Lakota Schools adding more armed officers

Lakota Schools will add eight more armed school resource officers during the coming school year. It’s the latest of many security enhancements being installed by Butler County’s largest school system. GREG LYNCH/2014

Lakota Schools will add eight more armed school resource officers during the coming school year. It’s the latest of many security enhancements being installed by Butler County’s largest school system. GREG LYNCH/2014

Butler County’s largest school system will have more armed school police officers during the coming school year than it has at any time in its history.

The Journal-News has learned Lakota school officials will add eight school resource officers that patrol the district’s 23 buildings, bringing its total to 18 armed officers.

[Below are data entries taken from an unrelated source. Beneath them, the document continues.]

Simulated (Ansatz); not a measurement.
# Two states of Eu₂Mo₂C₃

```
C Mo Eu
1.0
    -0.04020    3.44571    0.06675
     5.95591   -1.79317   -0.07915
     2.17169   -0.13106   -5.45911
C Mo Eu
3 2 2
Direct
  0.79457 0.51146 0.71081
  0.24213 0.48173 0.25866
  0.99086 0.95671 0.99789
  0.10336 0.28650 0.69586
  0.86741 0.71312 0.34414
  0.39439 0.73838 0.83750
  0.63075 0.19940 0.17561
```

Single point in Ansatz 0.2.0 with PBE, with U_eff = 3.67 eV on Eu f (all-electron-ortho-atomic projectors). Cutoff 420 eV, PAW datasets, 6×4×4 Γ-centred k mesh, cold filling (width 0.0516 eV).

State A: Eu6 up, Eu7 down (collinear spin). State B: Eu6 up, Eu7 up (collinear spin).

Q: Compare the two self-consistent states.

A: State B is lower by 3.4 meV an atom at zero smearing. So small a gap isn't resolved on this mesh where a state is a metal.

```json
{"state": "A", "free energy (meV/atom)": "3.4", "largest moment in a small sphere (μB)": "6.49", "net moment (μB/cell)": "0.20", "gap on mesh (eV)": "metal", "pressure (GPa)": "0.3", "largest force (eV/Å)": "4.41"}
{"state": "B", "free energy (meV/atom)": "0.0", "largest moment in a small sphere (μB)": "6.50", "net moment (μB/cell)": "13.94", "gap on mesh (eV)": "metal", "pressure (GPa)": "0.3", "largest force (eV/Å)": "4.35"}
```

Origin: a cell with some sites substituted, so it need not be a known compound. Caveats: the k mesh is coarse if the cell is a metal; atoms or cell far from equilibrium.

The 16,500-student district, which is the eighth largest in Ohio, has for years used armed officers supplied by West Chester Township Police and the Butler County Sheriff’s Office for building and campus security.

“We appreciate our partnerships with the West Chester Police and Butler County Sheriff’s Office,” said Lakota Superintendent Matthew Miller. “Increasing the number of school resource officers is another layer in our safety and security protocols”

Julie Shaffer, Lakota school board president, said “the decision to hire additional school resource officers is one that we stand behind as a school board.”

“The safety and security of our students and staff is always our top priority. Each school campus will now have a dedicated officer helping to keep our students safe,” said Shaffer.

Lakota’s school board voted last month to opt out of new school security tax ballot issue, saying it has already asked local taxpayers — as part of a 2013 tax hike — to help fund school security, and that approval of an operating levy that year has provided sufficient funds to date.

Following the passage of the 2013 levy, the district more than tripled the number of its school resource officers to 10.

All Butler County schools are periodically served by a rotation of armed school resource officers, but the shooting massacres earlier this year at Florida and Texas high schools have raised the issue of protecting schools from attack to historical highs.

As part of that trend locally, more Butler County schools — though so far not Lakota — are considering allowing some trained school staffers access to firearms during classes to help protect students should school resource officers and local police not be able to respond in a timely fashion to an armed attacker.

Lakota officials have made it a practice to not publicly discuss the specific deployment of armed school resource officers and other details about its security procedures and technology so as not to aid anyone seeking to use such information as part of an assault on the schools.

Officials said, however, the new school resource officer hirings will allow “full-time law enforcement coverage at every Lakota school campus.”